Britain’s best property auction houses
The painfully slow business of house buying can be avoided by the increasingly popular route of snapping up a home at an auction – but the process is not for the faint-hearted. This article first appeared on the Sunday Times. We have compiled a list of the best property auction houses in Britain.
The upsides are that the process can take a month or less, you can see rival purchasers and know what they will pay. The downsides are that auctions can attract ‘problem’ homes which, say, need renovation, have sitting tenants or are hard-to-sell like flats above shops.
But auctions frequently allow canny buyers to pay lower-than-average prices so long as they do their research and stay calm in the pressure of the bidding room.

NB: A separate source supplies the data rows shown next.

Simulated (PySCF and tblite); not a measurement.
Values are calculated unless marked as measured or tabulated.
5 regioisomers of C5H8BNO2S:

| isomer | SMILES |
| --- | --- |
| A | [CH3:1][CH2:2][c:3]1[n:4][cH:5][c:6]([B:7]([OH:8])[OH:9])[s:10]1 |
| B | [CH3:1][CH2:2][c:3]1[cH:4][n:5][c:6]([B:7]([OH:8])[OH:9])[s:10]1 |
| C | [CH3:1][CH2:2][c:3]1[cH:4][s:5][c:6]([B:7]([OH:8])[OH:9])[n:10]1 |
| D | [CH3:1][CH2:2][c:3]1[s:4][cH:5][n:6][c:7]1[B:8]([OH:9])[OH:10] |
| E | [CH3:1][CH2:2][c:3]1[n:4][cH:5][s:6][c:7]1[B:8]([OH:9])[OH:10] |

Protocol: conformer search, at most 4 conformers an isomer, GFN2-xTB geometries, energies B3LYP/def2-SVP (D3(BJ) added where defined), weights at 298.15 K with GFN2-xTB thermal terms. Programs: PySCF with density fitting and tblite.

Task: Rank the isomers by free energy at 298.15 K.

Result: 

Best auctioneers for property
- Allsop: everything from individual flats to landlord portfolios
- Auction House: mostly in London, eastern England, the Midlands and the north
- Barnard Marcus: handling properties across the UK but auctions all in central London
- Barnett Ross: north London-based, selling homes requiring renovation to full blocks of apartments;
- Brendons Auctioneers: specialising in low-cost flats and small houses in London suburbs and commuter areas
- Brown & Co: East Anglia and Midlands auctioneers, specialising in rural property
- Countrywide: wide range of homes with auctions from Exeter to Glasgow
- Fox & Sons: homes and shops under the hammer in Southampton
- Griffiths & Charles: specialising in Worcestershire property, sometimes selling house contents too
- Hunters: selling homes and shops in York
- Martin & Pole: auctioning homes in Reading and Wokingham
- Michael Poole: auctioning homes in the Newcastle area
- Penny Cuick: small homes, flats and local shops in Birmingham suburbs
- Savills: usually higher-end houses, auctioned in central London or Nottingham
- Seel & Co: low-cost flats and houses in south Wales
- Sharpes: low-cost homes in Bradford, popular with buy-to-let bidders
- Shobrook & Co: Plymouth auctioneer known for tenanted homes, part-vacant investment properties or thoserequiring renovation
- Strettons: Mostly London and southern England low-cost homes
- Symonds & Sampson: Dorset auctioneer known for homes and building plots
- Wilsons Auctions: Six offices in Midlands, Wales, Scotland and Ireland, specialising in small homes and shops
Top tips for buying a house at auction
- Visit an auction without bidding to see if you like the experience;
- If you go ahead, order a catalogue for a future auction (available three weeks in advance);
- View a property you like – the auctioneer arranges visits for individuals or groups;
- Get a survey done, even if one is included in the seller’s ‘legal pack’ – the agent may do this to avoid multiple surveyors from rival bidders;
- Sort finances – successful bidders pay 10 per cent immediately, the rest within 28 days;
- Instruct a conveyancing solicitor familiar with auction purchases such as through www.express-conveyancing.co.uk;
- Set a personal spending limit including legal, transaction and renovation costs;
- Take all legal, mortgage and ID paperwork to the auction;
- Once bidding begins, make clear hand signals and verbal bids on your ‘lot’;
- Avoid being carried away in a bidding war and exceeding your limit.